Donald Trump and Pam Bondi appear to have committed a federal crime relating to an apparent bribe solicited by the Florida Attorney General and paid by Trump and the Trump Foundation, according to a criminal complaint filed today by Citizens for Responsibility and Ethics in Washington (CREW). The complaint also calls for an investigation into whether the Trump Foundation broke federal criminal law by making numerous false reports to the IRS on its tax forms.

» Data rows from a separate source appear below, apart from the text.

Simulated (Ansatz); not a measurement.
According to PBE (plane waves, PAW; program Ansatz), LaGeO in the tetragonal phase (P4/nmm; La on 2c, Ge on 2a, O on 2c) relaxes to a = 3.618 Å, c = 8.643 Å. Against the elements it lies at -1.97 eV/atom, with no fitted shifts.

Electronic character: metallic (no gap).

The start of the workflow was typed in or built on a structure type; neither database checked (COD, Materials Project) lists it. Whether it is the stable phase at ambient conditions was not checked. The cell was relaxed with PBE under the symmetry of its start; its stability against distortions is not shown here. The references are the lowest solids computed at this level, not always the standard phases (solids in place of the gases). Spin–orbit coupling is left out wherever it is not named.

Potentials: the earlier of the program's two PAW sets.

A few weeks before a newspaper reported that her office was considering joining a lawsuit against Trump University, Bondi personally solicited a campaign contribution from Trump, which her political committee received four days after the news report was published. A month later, her office told newspapers it would not be taking legal action against Trump or Trump University. This was followed by a fundraiser at Mar-a-Lago, Trump’s private Florida club, for which Bondi was charged less than $5,000, well below the market rate, which may have been a reward for Bondi’s refusal to file charges. This timeline suggests that Bondi may have solicited the contribution—and Trump and the Foundation may have paid it—as a bribe to influence her office’s action.

“The bribery of an elected official is the ultimate betrayal of the public’s trust, and the facts strongly suggest that happened here,” CREW Executive Director Noah Bookbinder said. “It will be shocking and disheartening if it turns out that Florida’s highest law enforcement official did indeed put her office up for sale and that Mr. Trump so readily paid for it.”

After CREW’s March IRS complaint against the Foundation for falsely claiming it did not engage in political activity, the Foundation admitted that the contribution was political and Trump or the Foundation paid a penalty to the IRS for engaging in political activity. The March complaint also noted that instead of Bondi’s group, the Foundation’s tax returns listed an organization that never received a donation. New reports have found four other organizations which appear on the Foundation’s returns but claim never to have received donations, as well as contributions from two companies that have denied giving it any money.

“We have now seen so many false statements on the Trump Foundation’s tax returns that it is hard to know whether we can believe anything the Foundation has claimed,” Bookbinder said. “The Department of Justice and US Attorney should immediately commence an investigation.”

Federal criminal law prohibits state officials working at agencies that receive federal funds from soliciting or accepting a bribe and prohibits anyone from bribing those state officials, with violations punishable by up to ten years in prison. Likewise, “knowingly and willfully” making “any materially false, fictitious, or fraudulent statement” on tax returns is punishable by up to five years in prison.